The team knows what it is working on, and you have a process that proves it.  There is business buy-in, so the team knows it's the right thing to work on. The stakeholders will be happy, so the team expects some kudos. Everyone knows where their piece fits into the current sprint/milestone/demo, and why that is important for the future of the project.  This, all wrapped together, is the object of the team's focus.

Know the priorities of your goal. Is it better to build performant or functioning software this cycle? Should the code be good or perfect? Tests too? Can your schedule accommodate "all of the above"? Different approaches to those questions can still look like the "same goal" but if each person has a different answer to the questions, there is a lack of focus.

Also, and this may sound obvious, but do not change your goals mid-sprint/cycle/sentence! If a sprint is defined, don't add to it after starting. If a feature is planned and started, don't add to it until the next planning phase. Changing goals are ludicrous to track. Your team cannot anticipate when new work will suddenly be added. No one can answer the question of "When will it be ready?" The dev team just sees arbitrary buckets of tasks, that can change or be added to, which certainly does not help them focus, and sometimes crushes morale.

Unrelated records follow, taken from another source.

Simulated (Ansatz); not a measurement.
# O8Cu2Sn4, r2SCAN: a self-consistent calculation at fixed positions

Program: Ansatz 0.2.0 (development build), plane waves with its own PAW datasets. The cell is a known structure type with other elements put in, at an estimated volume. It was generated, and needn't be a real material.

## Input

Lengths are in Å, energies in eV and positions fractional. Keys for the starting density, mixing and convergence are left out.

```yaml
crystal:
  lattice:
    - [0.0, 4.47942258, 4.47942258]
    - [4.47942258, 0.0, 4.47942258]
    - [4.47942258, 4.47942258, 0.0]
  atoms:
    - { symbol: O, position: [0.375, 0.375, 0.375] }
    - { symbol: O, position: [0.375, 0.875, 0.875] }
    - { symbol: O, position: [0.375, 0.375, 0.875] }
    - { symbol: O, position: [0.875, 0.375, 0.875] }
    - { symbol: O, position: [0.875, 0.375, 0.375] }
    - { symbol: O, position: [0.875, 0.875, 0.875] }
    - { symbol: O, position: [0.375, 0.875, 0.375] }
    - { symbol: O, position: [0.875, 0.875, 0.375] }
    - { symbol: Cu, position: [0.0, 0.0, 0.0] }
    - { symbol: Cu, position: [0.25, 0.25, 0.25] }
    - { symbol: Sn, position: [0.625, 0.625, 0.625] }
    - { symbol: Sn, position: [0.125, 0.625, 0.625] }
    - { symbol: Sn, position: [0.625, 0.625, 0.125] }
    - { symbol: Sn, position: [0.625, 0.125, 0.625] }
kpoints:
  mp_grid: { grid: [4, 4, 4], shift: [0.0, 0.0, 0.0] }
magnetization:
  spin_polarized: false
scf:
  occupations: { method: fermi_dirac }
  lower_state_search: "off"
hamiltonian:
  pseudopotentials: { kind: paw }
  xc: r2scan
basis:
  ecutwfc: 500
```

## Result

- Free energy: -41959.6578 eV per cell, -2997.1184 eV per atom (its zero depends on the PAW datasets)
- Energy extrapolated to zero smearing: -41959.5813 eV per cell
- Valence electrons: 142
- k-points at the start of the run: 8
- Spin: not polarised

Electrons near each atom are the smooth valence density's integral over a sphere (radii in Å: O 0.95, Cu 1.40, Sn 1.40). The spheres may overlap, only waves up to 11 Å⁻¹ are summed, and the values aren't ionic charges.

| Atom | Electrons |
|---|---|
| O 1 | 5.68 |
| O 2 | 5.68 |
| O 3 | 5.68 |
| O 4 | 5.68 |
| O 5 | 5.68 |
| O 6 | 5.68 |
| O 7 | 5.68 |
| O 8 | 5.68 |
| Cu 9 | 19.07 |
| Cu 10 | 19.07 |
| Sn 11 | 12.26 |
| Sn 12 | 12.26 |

"Self-Motivated to Achieve"


Did you team catch the fire? Do they believe in the project? Are they excited to show off the demo? Can they hang their hat on a day/week/sprint worth of work? Would they call it their own?

Like many things, people make more an effort and achieve better results when they are passionate about what they are doing. Being a creative bunch, software developers need a little room to grow their ideas, so don't force opinions all the time. Make important tasks, not just filler or "grunt work"; even test writing can be meaningful. Open up parts of the process and operations to others, to grow their experience and to give more responsibility. Be careful of someone hogging all the hard-stuff/glory/blame - this is a team. Compliment a nicely developed feature, or a sweet algorithm. Tangibly celebrate team accomplishments! (FYI - an email barely counts.)

The more involved someone feels in the team, and in the process, the more meaningful their work becomes, and the more ownership they will take. And they will be self-motivated to reach team goals and achieve higher standards.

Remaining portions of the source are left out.